Tax Changes: Opportunity or Challenge for Your Business?

 

Accelerated updates in tax legislation present significant challenges but also open new opportunities for business owners. The amendments to the Personal Income Tax Law (hereinafter: “Law“), which are effective from January 2025, introduce substantial changes across various aspects. It is crucial to examine how these new rules impact businesses and their financial planning. This article sheds light on only a part of the amendments relevant from the perspective of the Law, while other key tax regulations such as the Corporate Income Tax Law and the Law on Tax Procedure and Tax Administration have also undergone significant revisions.

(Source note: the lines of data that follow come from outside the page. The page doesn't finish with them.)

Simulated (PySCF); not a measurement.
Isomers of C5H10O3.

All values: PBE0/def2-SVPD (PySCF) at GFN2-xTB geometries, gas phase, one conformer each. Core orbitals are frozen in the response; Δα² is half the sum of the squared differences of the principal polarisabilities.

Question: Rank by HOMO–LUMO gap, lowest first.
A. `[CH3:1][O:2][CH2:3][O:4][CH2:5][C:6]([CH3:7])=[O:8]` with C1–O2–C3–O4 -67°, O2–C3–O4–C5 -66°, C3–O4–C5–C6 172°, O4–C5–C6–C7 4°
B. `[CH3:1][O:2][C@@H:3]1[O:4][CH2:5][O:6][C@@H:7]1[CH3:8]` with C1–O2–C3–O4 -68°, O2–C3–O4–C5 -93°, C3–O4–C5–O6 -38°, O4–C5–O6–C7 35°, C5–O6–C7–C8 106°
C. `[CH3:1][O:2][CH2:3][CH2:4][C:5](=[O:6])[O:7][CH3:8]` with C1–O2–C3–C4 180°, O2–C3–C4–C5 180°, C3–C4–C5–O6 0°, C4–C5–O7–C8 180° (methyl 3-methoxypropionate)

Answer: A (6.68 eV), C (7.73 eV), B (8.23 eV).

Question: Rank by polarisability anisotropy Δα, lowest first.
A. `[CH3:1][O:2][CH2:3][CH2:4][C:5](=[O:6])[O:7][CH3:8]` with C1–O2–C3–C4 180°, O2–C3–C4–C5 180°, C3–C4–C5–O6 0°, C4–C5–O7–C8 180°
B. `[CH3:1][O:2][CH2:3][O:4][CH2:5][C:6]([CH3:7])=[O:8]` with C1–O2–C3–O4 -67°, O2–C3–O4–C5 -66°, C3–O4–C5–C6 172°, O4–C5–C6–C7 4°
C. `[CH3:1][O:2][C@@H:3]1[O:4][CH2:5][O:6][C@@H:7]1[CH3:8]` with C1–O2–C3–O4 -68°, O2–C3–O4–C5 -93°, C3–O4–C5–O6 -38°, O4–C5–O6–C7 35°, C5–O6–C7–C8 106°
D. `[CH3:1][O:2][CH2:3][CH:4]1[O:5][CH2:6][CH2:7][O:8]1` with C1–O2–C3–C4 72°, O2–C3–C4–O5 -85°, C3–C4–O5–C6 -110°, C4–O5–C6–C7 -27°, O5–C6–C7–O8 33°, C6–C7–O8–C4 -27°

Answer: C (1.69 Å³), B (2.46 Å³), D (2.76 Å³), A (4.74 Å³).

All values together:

Are you ready to adjust your strategies to these changes? This blog provides a comprehensive overview of the key amendments to the Law that will mark 2025, offering you practical advice for compliance and tools that will help you take timely action.

Proactivity is key – because when it comes to taxes, even the smallest detail can make a difference between cost optimization and unwanted consequences.


Amendments to the Personal Income Tax Law for 2025

 

With the onset of 2025, the Republic of Serbia is introducing significant changes to the Law, which will have a direct impact on employers, employees, and specific professions such as seafarers. These changes require careful planning and adjustment to ensure compliance with the new regulations and to fully utilize the benefits and incentives that the Law provides.

Specifically, the changes include:

a) Increase in the non-taxable amount of salaries;
b) Extension of the right to a refund of a portion of the paid tax and contributions on salaries for newly employed persons;
c) Detailed tax regulation on the treatment of seafarers’ income;
d) Increase in the non-taxable amount for daily allowances for business trips abroad;
e) Introducing new conditions for the tax incentives for investments in AIFs;
f) Increase in the minimum dinar amounts of monthly salaries for foreign employees and returnees, which are necessary to qualify for tax incentives; and
g) New aligned dinar non-taxable amounts of personal income tax with the annual consumer price index in 2024.

 


1) Increase in the Non-Taxable Amount of Salaries

 

One of the most significant amendments to the Law is the increase in the non-taxable monthly amount of salaries from the previous RSD 25,000 (~ 210 EUR) to RSD 28,423 (~ 240 EUR). This change leads to a reduction in the tax base applied to salaries, which directly results in a lower tax obligation for the employer.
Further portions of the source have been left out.